The Ambassador recalled that Georgia, the heart of the Caucasus, is one of the cradles of global viticulture. Vines have been grown there for thousands of years, in ideal geological and climate conditions. The oldest seeds, found in various parts of the country, date back to at least 8000 BC and belong to the Vitis Vinifera species. Today, 525 native vine varieties are grown in Georgia.
The Director General of the OIV, Mr Jean-Marie Aurand, praised the second occurrence of this presentation and thanked Georgia for its considerable involvement in the OIV's activities since the World Congress in Tbilisi in 2010. Specifying that he was to travel to Georgia at the beginning of June, Mr Aurand emphasised the resurgence of Georgian wines. Small winegrowers, cooperatives and independent wineries rival one another in terms of quality.

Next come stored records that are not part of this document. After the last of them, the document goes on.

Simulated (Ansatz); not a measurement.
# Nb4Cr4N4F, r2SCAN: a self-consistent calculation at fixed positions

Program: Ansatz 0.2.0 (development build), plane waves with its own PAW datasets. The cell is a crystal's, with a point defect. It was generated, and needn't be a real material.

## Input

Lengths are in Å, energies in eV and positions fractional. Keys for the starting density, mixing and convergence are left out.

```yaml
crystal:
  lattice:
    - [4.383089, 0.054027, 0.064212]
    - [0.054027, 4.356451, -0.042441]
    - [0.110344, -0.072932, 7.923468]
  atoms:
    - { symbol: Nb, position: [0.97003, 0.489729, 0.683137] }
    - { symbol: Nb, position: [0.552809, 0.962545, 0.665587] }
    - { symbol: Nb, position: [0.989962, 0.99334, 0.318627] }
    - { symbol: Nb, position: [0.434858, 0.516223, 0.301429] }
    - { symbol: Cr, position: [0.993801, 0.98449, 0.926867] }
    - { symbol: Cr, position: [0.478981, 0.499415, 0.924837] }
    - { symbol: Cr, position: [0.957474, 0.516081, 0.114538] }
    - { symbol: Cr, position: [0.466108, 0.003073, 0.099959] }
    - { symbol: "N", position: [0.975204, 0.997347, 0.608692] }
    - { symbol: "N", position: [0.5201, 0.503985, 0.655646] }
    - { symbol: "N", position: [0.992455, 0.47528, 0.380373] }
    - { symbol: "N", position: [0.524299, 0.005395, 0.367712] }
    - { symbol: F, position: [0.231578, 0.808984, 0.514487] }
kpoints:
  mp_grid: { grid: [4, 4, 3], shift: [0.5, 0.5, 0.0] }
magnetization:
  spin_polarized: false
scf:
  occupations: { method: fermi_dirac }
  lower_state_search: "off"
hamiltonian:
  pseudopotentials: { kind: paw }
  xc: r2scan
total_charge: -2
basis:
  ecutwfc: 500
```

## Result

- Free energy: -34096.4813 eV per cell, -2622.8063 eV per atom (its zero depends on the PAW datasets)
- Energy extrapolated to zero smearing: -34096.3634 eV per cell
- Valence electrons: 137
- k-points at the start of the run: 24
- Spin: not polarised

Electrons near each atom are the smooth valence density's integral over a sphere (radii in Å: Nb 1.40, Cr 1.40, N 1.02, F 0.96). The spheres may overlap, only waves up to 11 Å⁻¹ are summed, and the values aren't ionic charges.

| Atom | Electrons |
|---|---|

Mr Giorgi Samanishvili, President of the Georgian National Wine Agency (GNWA), presented various aspects of the history and the challenges surrounding Georgian viticulture, insisting on the fact that wine represents a treasure, a part of the culture and an asset for Georgia. Vines can be found everywhere, and are deeply rooted in the daily lives of Georgian people, in poetry, painting and architecture.
This vine and wine culture is closely linked to the country's history. Careful attention has been paid to viticultural traditions, which have been passed down through the generations. Since December 2013, traditional winemaking in a Qvevri (a large clay jar) has been on the UNESCO Intangible Cultural Heritage of Humanity List.
Gaumarjos, a toast to you in Georgian!